One of the stupider arguments in the comment threads and elsewhere against implementing a state income tax—especially a high-earners income tax on millionaires—is that if we tax the wealthy, they’ll all move out of state.
Huh. Really? To where? Across the border to Idaho, where the top bracket is currently 7.8 percent? Or perhaps we’ll see economic refugees pouring into Oregon, seeking shelter under its 9 percent top rate? Or maybe nearby Montana at 6.9% or California at a whopping 10.3%.
In fact, apart from Washington, there are only six other states with no income tax—Alaska, Wyoming, South Dakota, Nevada, Texas and Florida—all either unbearably hot or unbearably cold for much of the year. So it’s hard to image that a top rate of between 1 and 5 percent would be enough impetus to prompt the wealthy—who have the luxury of affording to live whereever they please—to pick up and leave our temperate clime, natural splendor and vibrant cultural scene for, say, Sioux Falls or Las Vegas.
Even maintaining a second home for tax purposes doesn’t make much economic sense when you look at the actual numbers across a range of incomes. For example, under the Kohl-Welles plan, a family earning $2 million a year would pay an additional $10,000 in state taxes, and the higher you go up the income scale the less the marginal utility of the money paid. Meanwhile, extending the tax downward to the lower income wealthy, while having more of a real-world impact, hardly costs them enough money to make a move financially worthwhile when a family earning $300,000 might pay only an additional $1,000 annually.

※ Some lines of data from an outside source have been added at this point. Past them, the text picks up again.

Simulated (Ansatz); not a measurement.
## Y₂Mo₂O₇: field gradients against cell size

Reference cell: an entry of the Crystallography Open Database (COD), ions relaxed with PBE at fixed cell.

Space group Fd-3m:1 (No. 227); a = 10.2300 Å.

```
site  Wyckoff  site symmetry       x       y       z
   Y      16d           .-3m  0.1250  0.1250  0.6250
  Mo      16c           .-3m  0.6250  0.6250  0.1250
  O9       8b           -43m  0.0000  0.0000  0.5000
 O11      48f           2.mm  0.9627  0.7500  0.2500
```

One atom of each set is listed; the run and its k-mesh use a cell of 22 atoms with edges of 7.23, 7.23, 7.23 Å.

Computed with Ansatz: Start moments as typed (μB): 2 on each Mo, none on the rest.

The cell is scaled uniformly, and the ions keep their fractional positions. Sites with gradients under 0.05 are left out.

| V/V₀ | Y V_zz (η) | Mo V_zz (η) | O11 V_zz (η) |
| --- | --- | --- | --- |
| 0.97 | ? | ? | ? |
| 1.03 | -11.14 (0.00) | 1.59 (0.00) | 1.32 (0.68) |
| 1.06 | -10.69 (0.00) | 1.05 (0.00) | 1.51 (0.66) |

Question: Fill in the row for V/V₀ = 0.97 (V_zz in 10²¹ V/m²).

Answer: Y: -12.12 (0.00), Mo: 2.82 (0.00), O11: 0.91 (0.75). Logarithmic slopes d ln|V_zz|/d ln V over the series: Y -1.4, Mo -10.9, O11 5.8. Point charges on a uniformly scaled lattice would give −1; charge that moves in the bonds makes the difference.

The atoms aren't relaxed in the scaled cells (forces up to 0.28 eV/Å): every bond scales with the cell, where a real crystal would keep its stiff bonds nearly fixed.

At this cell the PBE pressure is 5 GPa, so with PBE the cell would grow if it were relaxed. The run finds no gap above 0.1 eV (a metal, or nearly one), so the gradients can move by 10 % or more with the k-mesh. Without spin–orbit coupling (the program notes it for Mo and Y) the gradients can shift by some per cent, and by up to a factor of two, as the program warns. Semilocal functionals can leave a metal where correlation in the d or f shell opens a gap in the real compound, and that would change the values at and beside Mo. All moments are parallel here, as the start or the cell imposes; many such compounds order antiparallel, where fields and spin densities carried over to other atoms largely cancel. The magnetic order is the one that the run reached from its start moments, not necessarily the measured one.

But in fact, I think even this analysis misses the point. In general, the wealthy aren’t as inherently selfish as some on the right suggest, and neither are they purely economic animals who make every decision according to the bottom line… both notions that put the most vocal critics of an income tax squarely in the philosophical camp of Karl Marx.
Humans are incredibly complicated creatures, and money is far from our only motivation. Some moved to our state for jobs, some for the music scene, some for nearby access to recreation and wilderness. (I moved here for love, and stayed because this is my daughter’s home.) To argue that a person earning $10 million a year, who chose to set down roots in our region for any number of reasons, would simply pick up and move his family to Texas to save a mere $90,000 in taxes a year, is absolutely ridiculous.
Furthermore, it is based on the false assumption that the wealthy as a group have no sense of social obligation and no understanding of or gratitude for the public investment that helped make their wealth possible, and that helps to protect and maintain both their property and their quality of life. Look at the Seattle precinct maps from the last time an income tax was on the ballot and you’ll see that the measure did best amongst those who were being asked to raise their taxes the most. In reality, it is the Frank Blethens of this world who are the exception to the rule, not ultra-wealthy fair-tax advocates like Warren Buffet and William Gates Sr.
Thus when Republicans and their surrogates insist that an income tax—any income tax—would drive wealth and jobs from our state, they show an incredible amount of disrespect for the integrity and intelligence of the wealthy, who for the most part, would be willing to pay a little more of their fair share, if they can be convinced the money would be put to good use.